Patent Publication Number: US-5631833-A

Title: Motor-assisted power steering control device

Description:
This is a divisional of application Ser. No. 08/051,545 filed Apr. 26, 1993 now U.S. Pat. No. 5,467,279. 
    
    
     FIELD OF THE INVENTION 
     The present invention relates to a motor-assisted power steering control device capable of obtaining a constant steering torque having smoothness and comfortableness by producing an auxiliary steering force depending on a steering force applied to a steering wheel. 
     BACKGROUND OF RELATED ART 
     In a conventional motor-assisted power steering control device disclosed in, for instance, Japanese Patent Application No. 287008/1988, a control quantity for a motor has been obtained by summing a correction quantity obtained by the differentiation value of an error value between a target control torque and an actual steering torque, and a basic auxiliary steering force which is determined on the basis of a steering torque applied when the steering wheel is operated and a target control torque. 
     In the conventional control device, however, there was no compensation to phase lag for the control quantity which was obtained by summing a correction quantity obtained by the differentiation of an error quantity and the basic auxiliary steering force, as described above. Accordingly, there were problems of limitation in the response characteristic and a cause of fine vibrations of the steering wheel. 
     SUMMARY OF THE INVENTION 
     It is an object of the present invention to provide a motor-assisted power steering control device capable of providing good response characteristic and realizing a stable feeling of steering operation. 
     In accordance with the present invention, there is provided a motor-assisted power steering control device which comprises a detecting means for detecting a steering torque of a steering wheel, a phase lead compensating means for compensating a phase lead of the detected steering torque, means for obtaining an error between the detected steering torque which has been compensated and a target steering torque, means for obtaining at least one among a proportional value, an integration value and a differentiation value on the error, a motor for generating an auxiliary steering torque of the steering wheel, and means for controlling the motor in response to the sum of the obtained values. 

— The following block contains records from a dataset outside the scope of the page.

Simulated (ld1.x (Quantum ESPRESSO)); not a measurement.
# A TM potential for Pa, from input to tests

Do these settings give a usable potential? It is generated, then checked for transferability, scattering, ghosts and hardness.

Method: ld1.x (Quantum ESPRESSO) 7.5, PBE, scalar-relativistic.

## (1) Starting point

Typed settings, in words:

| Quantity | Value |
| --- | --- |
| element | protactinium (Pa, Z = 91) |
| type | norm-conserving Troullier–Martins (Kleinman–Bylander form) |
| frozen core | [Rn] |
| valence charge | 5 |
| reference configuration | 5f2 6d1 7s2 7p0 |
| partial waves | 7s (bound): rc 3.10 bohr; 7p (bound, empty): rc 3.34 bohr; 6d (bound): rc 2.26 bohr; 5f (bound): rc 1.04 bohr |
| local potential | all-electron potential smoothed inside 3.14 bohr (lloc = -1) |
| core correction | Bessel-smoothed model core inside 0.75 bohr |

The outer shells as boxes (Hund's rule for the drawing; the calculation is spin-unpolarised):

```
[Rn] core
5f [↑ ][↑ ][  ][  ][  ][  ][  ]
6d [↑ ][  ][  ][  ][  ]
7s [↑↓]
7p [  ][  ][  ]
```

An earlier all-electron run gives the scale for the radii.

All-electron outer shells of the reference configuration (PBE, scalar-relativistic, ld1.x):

     In accordance with a second embodiment of the present invention, there is provided a motor-assisted power steering control device which comprises a detecting means for detecting a steering torque of a steering wheel, means for obtaining an error between the detected steering torque and a target steering torque, means for obtaining a proportional value, an integration value and a differentiation value on the error, a motor for generating an auxiliary steering torque of the steering wheel, a first clipping means for determining the lower limit clipping value of the integration value as the lower limit value of an instruction voltage value or an instruction current value of the motor, a second clipping means for determining by clipping a control value obtained by summing a proportional value, an integration value and a differentiation value between the upper and lower limit values of the instruction voltage value or the instruction current value of the motor, and means for controlling the motor in response to the sum of the obtained values. 
    
    
     BRIEF DESCRIPTION OF THE DRAWINGS 
     In drawings: 
     FIG. 1 is a block diagram of an embodiment of a control section of the motor-assisted power steering control device according to the present invention; 
     FIG. 2 is a diagram of the motor-assisted power steering control device of the present invention; 
     FIG. 3 is a diagram showing an embodiment of a motor driving means for the present invention; and 
     FIG. 4 is a block diagram of another embodiment of the control section for the motor-assisted power steering control device according to the present invention. 
    
    
     DETAILED DESCRIPTION OF THE PREFERRED EMBODIMENTS 
     Referring to the drawings, the preferred embodiments of the present invention will be described. 
     FIG. 2 shows a basic structure of the motor-assisted power steering control device of a first embodiment of the present invention. In FIG. 2, reference numeral 1 designates a steering wheel, numeral 2 designates a steering torque detecting means which produces an output corresponding to a steering force to the steering wheel 1, numeral 3 designates a motor which is connected to a steering shaft 5 by means of a speed reducing mechanism 4, numeral 6 designates a control section for calculating a control quantity from an output from the steering torque detecting means 2 to control the motor depending on the control quantity, and numeral 7 designates wheels. 
     FIG. 1 shows the construction of the control section 6 wherein numeral 10 designates a phase lead compensating means for compensating a phase lead of steering torque, numeral 11 designates a determining means for determining a target steering torque, numeral 12 designates a proportional means, numeral 13 designates an integration means, numeral 14 designates a differentiation means, numeral 15 designates a motor driving means, numeral 16 designates a subtracting means and numeral 17 designates an adding means.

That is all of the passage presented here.